Thursday, August 30, 2007

with blessing comes responsibility

His Holiness Penor Rinpoche gives Empowerment


Meeting with Karma Kuchen Rinpoche, a revered Tulku
who will be our next lineage holder.
When I walked in the room, his kindness and gentleness
pervaded every cell of my body.
My heart cracked open just to be in his holy presence.
photo: George Lam


I keep waiting for that lull in time or mind to sit and write. It never is. Minutes, moments, hours days, roll and crest and time just is yet isn't. So now, I am no longer waiting, simply doing.


Retreat was rich, textured. I arrived with a mind and heart weighted with an accumulation of tension, misery - burnt out and in despair. The week before I left, my only thought was to get there. I knew retreat with the blessings of HH Penor Rinpoche is the opportunity to feast on the potential of everything. It is the display of compassion alive in every moment, vivid. Teachings occurred every day - immeasurable blessings of wisdom - by Holiness and other Lamas, whose only thought is to help us awaken loving kindness, compassion, joy and equanimity from the depths of our heart.

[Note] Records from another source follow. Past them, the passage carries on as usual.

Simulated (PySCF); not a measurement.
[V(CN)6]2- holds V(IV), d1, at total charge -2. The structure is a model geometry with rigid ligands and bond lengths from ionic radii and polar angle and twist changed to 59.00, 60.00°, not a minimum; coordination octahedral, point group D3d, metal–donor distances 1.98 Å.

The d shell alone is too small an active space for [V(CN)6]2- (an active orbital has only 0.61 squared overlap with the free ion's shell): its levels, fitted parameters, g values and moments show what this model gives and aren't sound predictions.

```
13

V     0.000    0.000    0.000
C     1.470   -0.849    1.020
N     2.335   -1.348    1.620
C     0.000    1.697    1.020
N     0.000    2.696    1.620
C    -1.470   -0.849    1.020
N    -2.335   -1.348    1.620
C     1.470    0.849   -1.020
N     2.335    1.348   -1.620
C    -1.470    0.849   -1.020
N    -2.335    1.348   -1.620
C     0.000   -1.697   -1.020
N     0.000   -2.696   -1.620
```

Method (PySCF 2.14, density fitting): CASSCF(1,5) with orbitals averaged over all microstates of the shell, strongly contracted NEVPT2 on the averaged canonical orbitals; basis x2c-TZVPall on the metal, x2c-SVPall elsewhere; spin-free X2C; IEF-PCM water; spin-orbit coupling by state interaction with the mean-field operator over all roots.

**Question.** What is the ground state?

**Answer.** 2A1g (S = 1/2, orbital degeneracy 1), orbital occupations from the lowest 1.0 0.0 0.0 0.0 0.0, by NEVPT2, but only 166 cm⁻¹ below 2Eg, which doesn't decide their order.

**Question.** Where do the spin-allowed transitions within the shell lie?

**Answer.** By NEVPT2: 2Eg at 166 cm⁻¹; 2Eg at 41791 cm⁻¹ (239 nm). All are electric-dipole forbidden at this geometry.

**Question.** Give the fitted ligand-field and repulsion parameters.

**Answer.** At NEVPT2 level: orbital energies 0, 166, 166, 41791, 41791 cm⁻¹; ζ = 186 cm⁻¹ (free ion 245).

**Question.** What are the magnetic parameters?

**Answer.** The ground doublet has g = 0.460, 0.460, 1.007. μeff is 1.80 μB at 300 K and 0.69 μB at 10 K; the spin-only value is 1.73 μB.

Morning practice starts with a Sang or smoke offering, which
Ani Tenzin did. Rigpai Dorje usually helped - but on this cold wet morning
I was moral support!


I worked hard; retreat is not a holiday, though it is far more enriching and refreshing than a week at the beach. I was up early and went back to the tent usually late, and filled each day as best I could with prayer and meditation, circumambulations of the Temple. It was my lifeline, I knew it, to secure my feet and heart to the place from which they were never really lost, I was just looking from the wrong angle.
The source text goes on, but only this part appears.